Exposure to less contaminants in roof top gardens says Russian case study
24 Oct 2013 09.41 am by Renny Wijeyamohan
Images courtesy of Camilla Berner, org-urb.dk.
The produce of roof top gardens from two apartment buildings in St Petersburg, Russia had lower levels of heavy metal contamination than produce grown 30 kilometres (18 miles) outside of the city – reports Cityfarmer.
Alexander Gavrilov, Agriculture Director of the Center for Citizen Initiatives in St Petersburg says, “It is remarkable that vegetables tested for heavy metals from roof top gardens have lower levels of metal contaminants than vegetables bought and tested from city markets. Ground level gardens have slightly higher levels than in rooftop produce but still less than vegetables from market.“
The Roof Top Gardening Program was introduced to St Petersburg in 1993 by a group of food gardeners interested in implementing roof top gardening techniques pioneered by Dr Martin Price of the US Educational Concerns for Hunger Organisation – who visited St Petersburg two years earlier in 1991.

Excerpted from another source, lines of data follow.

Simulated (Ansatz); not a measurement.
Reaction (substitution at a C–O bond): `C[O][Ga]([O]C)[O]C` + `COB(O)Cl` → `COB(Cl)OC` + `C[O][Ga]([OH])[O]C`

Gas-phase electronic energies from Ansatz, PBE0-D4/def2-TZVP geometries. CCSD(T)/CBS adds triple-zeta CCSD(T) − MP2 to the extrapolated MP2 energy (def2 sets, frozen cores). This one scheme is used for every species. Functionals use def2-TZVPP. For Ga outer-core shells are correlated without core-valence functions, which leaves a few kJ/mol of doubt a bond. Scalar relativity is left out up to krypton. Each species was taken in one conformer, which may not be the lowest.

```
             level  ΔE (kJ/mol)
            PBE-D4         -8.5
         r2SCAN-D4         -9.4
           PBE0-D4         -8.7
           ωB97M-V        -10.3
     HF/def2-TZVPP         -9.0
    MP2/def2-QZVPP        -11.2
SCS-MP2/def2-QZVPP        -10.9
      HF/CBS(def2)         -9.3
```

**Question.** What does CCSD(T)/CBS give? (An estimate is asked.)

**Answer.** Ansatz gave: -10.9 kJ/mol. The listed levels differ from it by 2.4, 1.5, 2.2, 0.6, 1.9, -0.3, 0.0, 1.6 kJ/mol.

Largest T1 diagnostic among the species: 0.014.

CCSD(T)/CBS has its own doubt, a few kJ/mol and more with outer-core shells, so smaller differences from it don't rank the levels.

The findings of the St Petersburg case study are not surprising considering Russia’s environmental history. Rapid industrialisation coupled with a ‘don’t ask, don’t tell’ policy surrounding environmental contamination means that large swathes of the countryside remain ‘brownfield’ land. Glenn E. Curtis reports that at 1990 nearly 40% of the country was categorised as under high or moderately high ecological stress.
The insulation of roof top gardens from pollutants like sewage, industrial run off and chemical contamination means that they can offer healthier produce for local gardeners. In Russia, where access to clean land is still a pressing issue for some, roof top gardens are a viable option to produce fruits and vegetables fit for human consumption.